(a) Method of accounting. (1) Section 818(a)(1) provides the general rule that all computations entering into the determination of taxes imposed by part I, subchapter L, chapter 1 of the Code, shall be made under an accrual method of accounting. Thus, the over-all method of accounting for life insurance companies shall be the accrual method. Except as otherwise provided in part I, the term “accrual method” shall have the same meaning and application in section 818 as it does under section 446 (relating to general rule for methods of accounting) and the regulations thereunder. For general rules relating to the taxable year for inclusion of income and deduction of expenses under an accrual method of accounting, see sections 451 and 461 and the regulations thereunder.

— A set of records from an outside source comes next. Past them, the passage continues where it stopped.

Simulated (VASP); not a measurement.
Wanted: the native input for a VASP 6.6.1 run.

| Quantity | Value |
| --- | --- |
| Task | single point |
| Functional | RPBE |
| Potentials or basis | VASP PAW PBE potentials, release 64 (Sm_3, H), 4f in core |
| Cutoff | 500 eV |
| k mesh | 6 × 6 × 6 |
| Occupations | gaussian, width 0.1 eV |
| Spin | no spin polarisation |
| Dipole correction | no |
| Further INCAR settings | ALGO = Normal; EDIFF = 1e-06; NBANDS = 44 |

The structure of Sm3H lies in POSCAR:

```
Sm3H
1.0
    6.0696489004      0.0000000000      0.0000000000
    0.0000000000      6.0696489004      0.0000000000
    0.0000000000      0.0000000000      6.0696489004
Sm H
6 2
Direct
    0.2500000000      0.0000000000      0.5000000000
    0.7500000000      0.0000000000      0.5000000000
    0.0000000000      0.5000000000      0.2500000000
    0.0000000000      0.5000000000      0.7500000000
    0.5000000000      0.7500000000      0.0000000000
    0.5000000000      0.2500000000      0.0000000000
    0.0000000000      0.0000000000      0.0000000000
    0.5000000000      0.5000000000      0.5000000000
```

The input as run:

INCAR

(2) Section 818(a)(2) provides that, to the extent permitted under this section, a life insurance company's method of accounting may be a combination of the accrual method with any other method of accounting permitted by chapter 1 of the Internal Revenue Code of 1954, other than the cash receipts and disbursements method. Thus, section 818(a)(2) specifically prohibits the use by a life insurance company of the cash receipts and disbursements method either separately or in combination with a permissible method of accounting. The term “method of accounting” includes not only the over-all method of accounting of the taxpayer but also the accounting treatment of any item. For purposes of section 818(a)(2), a life insurance company may elect to compute its taxable income under an over-all method of accounting consisting of the accrual method combined with the special methods of accounting for particular items of income and expense provided under other sections of chapter 1 of the Internal Revenue Code of 1954, other than the cash receipts and disbursements method. These methods of accounting for special items include the accounting treatment provided for depreciation (section 167), research and experimental expenditures (section 174), soil and water conservation expenditures (section 175), organizational expenditures (section 248), etc. In addition, a life insurance company may, where applicable, use the crop method of accounting (as provided in the regulations under sections 61 and 162), and the installment method of accounting for sales of realty and casual sales of personalty (as provided in section 453(b)). To the extent not inconsistent with the provisions of the Internal Revenue Code of 1954 or the regulations thereunder and the method of accounting adopted by the taxpayer pursuant to this section, all computations entering into the determination of taxes imposed by part I shall be made in a manner consistent with the manner required for purposes of the annual statement approved by the National Association of Insurance Commissioners.
(3)(i) An election to use any of the special methods of accounting referred to in subparagraph (2) of this paragraph which was made pursuant to any provisions of the Internal Revenue Code of 1954 or prior revenue laws for purposes of determining a company's tax liabilities for prior years, shall have the same force and effect in determining the items of gross investment income under section 804(b) and the items of deduction under section 804(c) of the Life Insurance Company Income Tax Act of 1959 (73 Stat. 112) as if such Act had not been enacted.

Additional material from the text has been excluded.